Yet, according to the long train of Ferguson-effect deniers, all these criminal-justice professionals are imagining a crime problem that they, the deniers, know is both nonexistent and insignificant.
Among the most unqualified of those deniers is President Barack Obama, who accused FBI director Comey of “cherry-picking data” and ignoring “the facts” on crime in pursuit of a “political agenda.” The idea that the president knows more about local crime and policing than the nation’s top law-enforcement official is absurd. Yet after DEA chief Rosenberg threw his weight behind the Ferguson effect, the White House lashed out again, petulantly claiming that he had no evidence.
The deniers whitewash the animosity that the police now face in urban areas, brushing off the rampant resistance to lawful police authority as mere “peaceful protest.” A black police officer in Los Angeles tells me: “Several years ago I could use a reasonable and justified amount of force and not be cursed and jeered at. Now our officers are getting surrounded every time they put handcuffs on someone. The spirit and the rhetoric of this flawed movement is causing more confrontations with police and closing the door on the gains in communication we had made before it began.” St. Louis alderman Jeffrey Boyd, at a news conference in July after his nephew was slain, made a poignant plea: “We march every time the police shoot and kill somebody. But we’re not marching when we’re killing each other in the streets. Let’s march for that.”

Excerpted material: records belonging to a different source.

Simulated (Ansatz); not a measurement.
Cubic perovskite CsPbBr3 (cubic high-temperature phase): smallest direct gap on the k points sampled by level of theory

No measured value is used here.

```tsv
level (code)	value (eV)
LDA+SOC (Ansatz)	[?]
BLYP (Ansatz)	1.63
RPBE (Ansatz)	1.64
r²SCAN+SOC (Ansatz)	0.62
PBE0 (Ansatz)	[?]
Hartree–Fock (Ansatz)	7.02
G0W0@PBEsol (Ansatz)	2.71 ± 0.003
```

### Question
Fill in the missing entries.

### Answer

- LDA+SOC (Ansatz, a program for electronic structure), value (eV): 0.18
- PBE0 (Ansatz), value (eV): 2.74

The St. Louis area includes Ferguson, the site of the police shooting that was so utterly distorted by protesters and the media. The Justice Department later determined that the officer’s use of force was justified, but the damage to the social fabric had already been done. Now cops making arrests in urban areas are routinely surrounded by bystanders, who swear at them and interfere with the arrests. The media and many politicians decry as racist pedestrian stops and broken-windows policing—the proven method of stopping major crimes by going after minor ones. Under such conditions, it isn’t just understandable that the police would back off; it is also presumably what the activists and the media critics would want. The puzzle is why the activists are now so intent on denying that such de-policing is occurring and that it is affecting crime. (A 2005 study out of the University of Washington previously documented the impact of de-policing on crime in the aftermath of the 2001 antipolice riots in Cincinnati.)
The answer lies in the enduring commitment of the antipolice Left to the “root causes” theory of crime. The Brennan Center study closes by hypothesizing that lower incomes, higher poverty rates, falling populations, and high unemployment are driving the rising murder rates in Baltimore, Detroit, Milwaukee, New Orleans, and St. Louis. But those characteristics have not dramatically worsened over the last year and a half. What has changed is the policing climate. “Proactive policing is what keeps our streets safe,” says Chief William Bryson, chairman of the Delaware Police Chiefs Council. “Officers will not hesitate to go into a situation that is obviously dangerous, but because of recent pronouncements about racism, they are not so likely to make a discretionary stop of a minority when yesterday they would have.”
To acknowledge the Ferguson effect would be tantamount to acknowledging that police matter, especially when the family and other informal social controls break down. Trillions of dollars of welfare spending over the last 50 years failed to protect inner-city residents from rising predation. Only the policing revolution of the 1990s succeeded in calming urban violence. As the data show, that achievement is now in jeopardy.
GRAPHIC CONTENT: Terror In Mexican Border State, 4 Beheadings by Los Zetas Cartel After Release of Narco-Cops
PIEDRAS NEGRAS, Coahuila — Terror continues to take hold of this border city as the number of gruesome beheadings by the Los Zetas drug cartel continues to grow. Just days after Los Zetas had beheaded three informants and made a gory show of spreading their heads around the city, they have done it again.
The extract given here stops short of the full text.